Genghis Khan

Genghis Khan was the leader of a destitute clan who prevailed in an inter-clan feud. He overcame all rivals and by 1206 was acknowledged as Genghis Khan (Universal Ruler) of all Mongolian people. He became one of the most supreme military leaders in the world. He subjected China, devastated Khwarezm (Uzbekistan) and became the creator of the Mongol nation and founder of one of the vastest empires in world history which stretched from Northern China to the Black Sea.

The success of the Mongol armies was the result of superior strategy, a highly mobile cavalry, endurance, discipline and a co-ordinated manner of fighting. They succeeded in the only successful winter invasion of Russia when the Mongol army moved with great speed on the frozen rivers - transforming an obstacle into a speedway to surprise the enemy.

The Mongols were not a numerous people, but from the outset Genghis Khan augmented his armies from Turkish tribes until the Turks in the Mongol armies outnumbered the native Monogols. Thus the Turkish language advanced across Asia with the Mongol armies. To communicate across their empire the Mongols established a transcontinental mail service creating thus a crucial bridge between East and West.

After the death of Genghis Khan the Empire was divided between his four sons: Jagatai, Tului and Ugudei. Each received 'ulus' (military levies), a 'jurt' (grazing area) and 'ingus' (a share in the tribute). Karakorum became the permanent capital.

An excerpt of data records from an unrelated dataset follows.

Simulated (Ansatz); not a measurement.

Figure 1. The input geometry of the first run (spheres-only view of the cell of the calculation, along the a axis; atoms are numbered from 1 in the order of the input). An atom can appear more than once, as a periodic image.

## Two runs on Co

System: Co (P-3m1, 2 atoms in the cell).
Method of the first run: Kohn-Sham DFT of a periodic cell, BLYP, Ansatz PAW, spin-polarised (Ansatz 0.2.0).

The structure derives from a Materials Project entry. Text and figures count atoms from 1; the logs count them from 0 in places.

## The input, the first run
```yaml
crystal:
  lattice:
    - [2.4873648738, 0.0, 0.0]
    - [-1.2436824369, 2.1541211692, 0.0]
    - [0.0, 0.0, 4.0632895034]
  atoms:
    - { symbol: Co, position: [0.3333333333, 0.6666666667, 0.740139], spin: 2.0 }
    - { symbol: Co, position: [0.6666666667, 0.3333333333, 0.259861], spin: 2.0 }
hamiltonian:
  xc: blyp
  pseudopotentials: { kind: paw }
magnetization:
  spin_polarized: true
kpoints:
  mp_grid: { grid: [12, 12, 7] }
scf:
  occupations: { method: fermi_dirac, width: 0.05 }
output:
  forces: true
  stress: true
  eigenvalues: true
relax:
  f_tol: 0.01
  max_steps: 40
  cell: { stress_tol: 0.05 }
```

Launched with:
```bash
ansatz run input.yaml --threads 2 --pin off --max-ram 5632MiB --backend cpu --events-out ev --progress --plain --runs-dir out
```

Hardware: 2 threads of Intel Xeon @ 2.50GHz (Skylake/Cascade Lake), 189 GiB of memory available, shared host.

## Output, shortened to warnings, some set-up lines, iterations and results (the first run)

The Great Khan Ugudei completed the subjugation of Northern China.
Batu Khan (grandson of Ghenghis Khan) conquered the west with Subutai who invaded Poland and Hungary. Batu established the Golden Horde over much of Russia. Europe was only saved because of the sudden retreat of the Mongols, caused by death of the great Khan in Karakorum.
Hulagu Khan conquered Persia and established the rule of the Il-Khans. Kublai Khan (another grandson of Ghenghis) conquered all of China.